Poor performance across all markets during 2018, particularly the last quarter, meant the £2.4bn (€2.6bn) Church of England Pensions Board (CEPB) slumped to a 2.6% investment loss for the year.
The loss was published in the board’s annual report this morning, and compared with a 9.4% gain in 2017.
CEPB’s public equities allocation lost 6.9%, and the board – which runs assets on behalf of four church pension schemes – cut its exposure to 65% of its £2bn return-seeking portfolio. The long-term target allocation is 35%.
Within its public equity allocation, the CEPB has also continued to reduce its allocation to UK equities, now 6% of the return-seeking pool.
The fund is split between the return-seeking pool, a £70m liability-matching pool consisting entirely of high-quality corporate bonds, and £340m of UK government bonds.
Over 2018, the return-seeking pool declined by 2.2%. This brought its five-year annualised return to 7.6%, and 7.9% a year for the 15 years to 31 December 2018.
Meanwhile, the board’s liability-matching pool lost 1.6% for 2018, compared with a 4.3% gain in 2017.
Pierre Jameson, CEPB’s chief investment officer, told IPE: “We are reducing UK equities in order to take advantage of the bigger opportunity set in global equities. The FTSE 100 and All Share [indices] are skewed towards commodities, mining and financials, with little exposure to, say, tech companies.”
He added that the decision had been vindicated by the outperformance of the MSCI World index versus the FTSE 100 over the past two years. Over the course of 2018, the MSCI World lost 3% compared with the FTSE 100’s 8.7% fall, while over three years to 29 July 2019 the global benchmark rose by 47.8%, outstripping the FTSE 100’s 29.3% gain.
Church eyes private equity and venture capital
The CEPB’s strongest performing asset classes during 2018 were emerging market sovereign bonds and private debt, which combined made up 8.5% of the return-seeking portfolio. During the year the allocation returned 11.5%.

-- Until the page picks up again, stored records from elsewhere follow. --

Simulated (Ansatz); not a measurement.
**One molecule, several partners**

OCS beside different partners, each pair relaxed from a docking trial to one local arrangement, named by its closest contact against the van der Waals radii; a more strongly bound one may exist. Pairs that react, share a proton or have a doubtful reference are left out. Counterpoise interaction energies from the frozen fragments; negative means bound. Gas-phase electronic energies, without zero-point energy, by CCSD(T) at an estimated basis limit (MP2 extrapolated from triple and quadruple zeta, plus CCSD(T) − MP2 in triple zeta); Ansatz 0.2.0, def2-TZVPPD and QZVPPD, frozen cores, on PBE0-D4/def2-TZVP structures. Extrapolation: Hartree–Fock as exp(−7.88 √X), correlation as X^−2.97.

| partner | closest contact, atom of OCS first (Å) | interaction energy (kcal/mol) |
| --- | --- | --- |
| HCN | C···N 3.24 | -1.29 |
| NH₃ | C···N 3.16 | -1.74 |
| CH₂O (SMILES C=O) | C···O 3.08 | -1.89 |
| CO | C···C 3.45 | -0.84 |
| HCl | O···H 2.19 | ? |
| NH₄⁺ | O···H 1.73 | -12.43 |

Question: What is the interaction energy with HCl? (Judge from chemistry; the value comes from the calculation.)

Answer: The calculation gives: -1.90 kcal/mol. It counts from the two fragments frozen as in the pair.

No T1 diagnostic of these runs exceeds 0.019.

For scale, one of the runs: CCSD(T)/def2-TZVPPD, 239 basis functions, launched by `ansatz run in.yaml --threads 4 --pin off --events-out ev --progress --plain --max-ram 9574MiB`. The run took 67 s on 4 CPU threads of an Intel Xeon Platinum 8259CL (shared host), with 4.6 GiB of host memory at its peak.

Property – 11.2% of the portfolio – returned 10.7%, while infrastructure equity (10.1% of the portfolio) returned 7.5%. The latter asset has returned 8.9% a year over the past five years, CEPB reported.
Earlier this year, the fund hired Cambridge Associates to increase its private equity allocation over the long term, aiming to reach 7% of the portfolio.
Jameson said the aim was to benefit from the illiquidity premium while also gaining exposure to assets that could not otherwise be accessed. The allocation would be global and would include an allocation to venture capital, he added.
The CEPB has also appointed HIG Whitehorse to run a second US private debt portfolio alongside existing manager Audax. The investment was first made three years ago and has since returned 7% a year. The long-term allocation will be doubled to 8% of the portfolio.
The fund also planned to change the way it calculated liabilities, and Jameson said the new private debt allocation “suits the way we will calculate liabilities, which will relate more to the yield of the portfolio”.
The CEPB follows an ethical investment policy and is advised by the church’s Ethical Investment Advisory Group. Jameson said that this ethical policy had added 1.3% to the return over 2018.